In my upcoming book, Father Sun, Mother Moon, I talk about how our Moon sign shows how we protect ourselves against the threats posed by the outside world. While Sun sign pushes our ego outward and looks for those areas in life where we might shine, the Moon interjects caution and uses intuition to help us avoid dangers and side-step obstacles.

Edvard Munch was a Sagittarian by Sun sign and he had Mars and Venus in Scorpio, but his Moon was in Capricorn and his artwork reflects that sign more than any other. We see some of Capricorn’s tendency toward anxiety and isolation in his most famous work, The Scream. However, I think the lithograph pictured here is among his most Capricornian pieces. (Click here to see a horoscope for Munch charted for noon.)
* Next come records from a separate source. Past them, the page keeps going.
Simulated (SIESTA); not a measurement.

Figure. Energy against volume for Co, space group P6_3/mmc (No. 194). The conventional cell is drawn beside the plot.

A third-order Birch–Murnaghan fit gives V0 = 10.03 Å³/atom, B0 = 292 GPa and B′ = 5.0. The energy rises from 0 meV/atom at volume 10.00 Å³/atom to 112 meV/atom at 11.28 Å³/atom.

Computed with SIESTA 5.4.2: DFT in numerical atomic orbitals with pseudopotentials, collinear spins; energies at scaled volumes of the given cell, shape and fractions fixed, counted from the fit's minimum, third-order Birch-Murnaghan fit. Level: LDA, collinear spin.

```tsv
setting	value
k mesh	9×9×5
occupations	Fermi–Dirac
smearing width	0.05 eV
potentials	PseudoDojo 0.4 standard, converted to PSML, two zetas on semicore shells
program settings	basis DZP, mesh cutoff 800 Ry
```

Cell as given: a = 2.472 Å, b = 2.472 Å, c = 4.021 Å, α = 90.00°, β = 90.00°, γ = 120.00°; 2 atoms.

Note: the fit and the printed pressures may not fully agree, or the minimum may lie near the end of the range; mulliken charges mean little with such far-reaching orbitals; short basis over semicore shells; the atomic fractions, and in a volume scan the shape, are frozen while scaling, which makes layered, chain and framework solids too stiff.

It is called Sin and it seems to depict a woman consumed with guilt because of a sexual tryst. But she could as easily be worrying over a tweet she just sent out or wondering if she over-tipped her hairdresser, (which, from the looks of her hair, she most certainly did.)

Worry is almost a state of being for Capricorns. They are never quite sure if they’ve done enough, if they’ve met the standard or proved their worth to authority. They are constantly reviewing themselves and judging their actions. This is one reason that this sign is famous for its cautious, step-by-step way of doing things. It is also a reason why Capricorns are so prone to dark moods and depression.

Edvard Munch certainly had his dark moods, and they are frequently reflected in his artwork. He was a guilt ridden Norwegian whose father was intensely religious and felt that just about everything about his son’s chosen profession was sinful. Munch escaped his father’s complaints by moving to Paris, but you have a sense, when you look at Munch’s work, that the old man’s voice never stopped ringing in his ears. (Click here to see a gallery of Edvard Munch’s work.)

With the Moon in Capricorn, Munch carried that angry, reproachful voice of his father deep within his psyche. It warned him of the moral dangers of sensuality and lust, (which is probably one reason why Munch’s art has such misogynistic tendencies.) It made him sensitive to slights and indications of disrespect, particularly from competing artist. And that voice probably spoke to Munch loudest whenever he picked up a brush or drawing instrument, challenging him to do his best and to prove his father wrong.

If Munch had been born with the Sun in Capricorn, this need to exceed expectations and meet high, personal standard would have been more outwardly directed. (Look at the careers of Henri Matisse or Paul Cezanne to see this.) But as his Moon sign, the Capricorn influence in Munch’s personality was internal. It became a part of his neurosis.

When I was student, one of my professors liked to put down poor Munch. He told us that the Norwegian was limited as a draftsman and a terrible colorist. “The only thing Munch had going for him,” he proclaimed, “was his neurosis.” That might be so, but a Capricorn neurosis is still a factor to be reckoned with. It was certainly enough to make Edvard Munch one of the most memorable artists of all time.